As U.S. Magistrate Judge John Facciola noted more than 10 years ago in McPeek v. Ashcroft, 202 F.R.D. 31, 33-34 (D.C 2001):

American lawyers engaged in discovery have never been accused of asking for too little. To the contrary, like the Rolling Stones, they hope if they ask for what they want, they will get what they need. They hardly need any more encouragement to demand as much as they can from their opponent.

The reason that lawyers do not self-regulate their discovery requests is self-evident: They can consume this free good without restraint. Under the American Rule, requesting parties have little financial incentive to narrow their requests or only seek information they expect to actually help them, because the cost of finding and producing the information falls on their opponent. And, while there are other incentives to curb wanton discovery abuse — such as professionalism, courtesy, reputation, discovery sanctions, FRCP 26(g), and proportionality — these measures only restrain the grossest of actions (and, often, only with Court intervention) and do not focus a requesting party or its counsel's mind on the marginal costs and benefits of a request quite like paying for it would.

The basis for the American Rule is well-known and perhaps most succinctly discussed by Judge Shira Scheindlin in Zubulake I:

Courts must remember that cost-shifting may effectively end discovery, especially when private parties are engaged in litigation with large corporations. As large companies increasingly move to entirely paper-free environments, the frequent use of cost-shifting will have the effect of crippling discovery in discrimination and retaliation cases. This will both undermine the 'strong public policy favoring resolving disputes on their merits,' and may ultimately deter the filing of potentially meritorious claims (Zubulake v. UBS Warburg, 217 FRD 309, 317-318, quoting Pecarsky v. Galaxiworld.com Limited, 249 F.3d 167, 172 (2d Cir. 2001)).

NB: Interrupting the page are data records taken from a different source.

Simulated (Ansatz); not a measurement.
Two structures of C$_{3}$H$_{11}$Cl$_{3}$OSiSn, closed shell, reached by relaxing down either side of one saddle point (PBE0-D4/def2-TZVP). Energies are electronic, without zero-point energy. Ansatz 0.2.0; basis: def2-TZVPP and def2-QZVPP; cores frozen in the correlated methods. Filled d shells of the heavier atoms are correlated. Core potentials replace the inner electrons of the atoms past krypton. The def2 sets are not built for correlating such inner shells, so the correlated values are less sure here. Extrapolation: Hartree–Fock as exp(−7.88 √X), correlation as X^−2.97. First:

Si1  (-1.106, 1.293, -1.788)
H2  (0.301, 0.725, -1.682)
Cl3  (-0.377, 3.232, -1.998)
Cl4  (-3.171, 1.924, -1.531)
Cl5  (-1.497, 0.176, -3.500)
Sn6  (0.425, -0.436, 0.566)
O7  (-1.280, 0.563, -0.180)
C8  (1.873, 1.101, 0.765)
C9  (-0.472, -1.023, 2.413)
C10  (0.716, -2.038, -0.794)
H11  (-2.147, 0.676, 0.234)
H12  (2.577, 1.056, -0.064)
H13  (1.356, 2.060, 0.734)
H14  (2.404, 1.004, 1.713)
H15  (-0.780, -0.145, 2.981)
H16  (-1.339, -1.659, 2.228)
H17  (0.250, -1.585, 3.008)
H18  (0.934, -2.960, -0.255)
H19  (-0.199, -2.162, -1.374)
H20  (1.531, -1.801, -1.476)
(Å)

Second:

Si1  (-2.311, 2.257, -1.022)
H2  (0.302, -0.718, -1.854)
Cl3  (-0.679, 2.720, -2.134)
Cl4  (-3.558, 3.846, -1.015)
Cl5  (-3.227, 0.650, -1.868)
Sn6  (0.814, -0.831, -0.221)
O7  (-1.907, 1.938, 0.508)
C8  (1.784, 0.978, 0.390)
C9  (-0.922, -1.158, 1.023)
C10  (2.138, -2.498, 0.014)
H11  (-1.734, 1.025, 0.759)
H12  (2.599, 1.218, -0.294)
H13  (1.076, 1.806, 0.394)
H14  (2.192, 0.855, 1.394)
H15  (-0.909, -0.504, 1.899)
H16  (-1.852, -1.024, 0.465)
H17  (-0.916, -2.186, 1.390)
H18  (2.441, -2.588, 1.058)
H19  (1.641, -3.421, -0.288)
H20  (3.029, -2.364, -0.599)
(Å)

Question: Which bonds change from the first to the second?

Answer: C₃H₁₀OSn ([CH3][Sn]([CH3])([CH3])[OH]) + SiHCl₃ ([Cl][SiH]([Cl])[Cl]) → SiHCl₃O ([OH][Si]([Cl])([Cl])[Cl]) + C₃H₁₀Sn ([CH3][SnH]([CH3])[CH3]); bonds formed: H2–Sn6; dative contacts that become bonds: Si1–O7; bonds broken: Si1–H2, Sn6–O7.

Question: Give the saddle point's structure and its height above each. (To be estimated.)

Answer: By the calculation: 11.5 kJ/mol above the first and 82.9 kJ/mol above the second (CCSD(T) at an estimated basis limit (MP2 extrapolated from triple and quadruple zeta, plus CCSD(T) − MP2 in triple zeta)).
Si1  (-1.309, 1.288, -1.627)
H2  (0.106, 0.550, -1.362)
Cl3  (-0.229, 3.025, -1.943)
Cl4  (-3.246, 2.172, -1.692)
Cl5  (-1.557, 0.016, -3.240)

In essence, the American Rule exists to prevent the doors of the courthouse being slammed shut on poor parties who cannot afford to prosecute their claims. This is why the best, least costly, most refined tool to manage the costs of discovery — making the requester pay — has been used only in cases where the data is not reasonably accessible.

However, the power behind the logic of the American Rule fades when the requested discovery has little to do with the merits of the claims and defenses. In the case of discovery on discovery, the requesting party does not seek information directly relevant to its claims or defenses, but rather seeks to verify that the responding party has complied with its obligations in responding to prior discovery requests. As an initial matter, courts should only permit this type of discovery in rare situations where good cause exists to suspect that such discovery will indeed yield relevant results. See, e.g., Federal Rule of Civil Procedure 26(b)(1). Too often, discovery on discovery is used as a strategic tool to increase costs incurred by the responding party and is sought not based on evidence that discovery abuse has occurred, but rather, "on a wing and a prayer," in the optimistic hope that a second go-round will yield relevant information.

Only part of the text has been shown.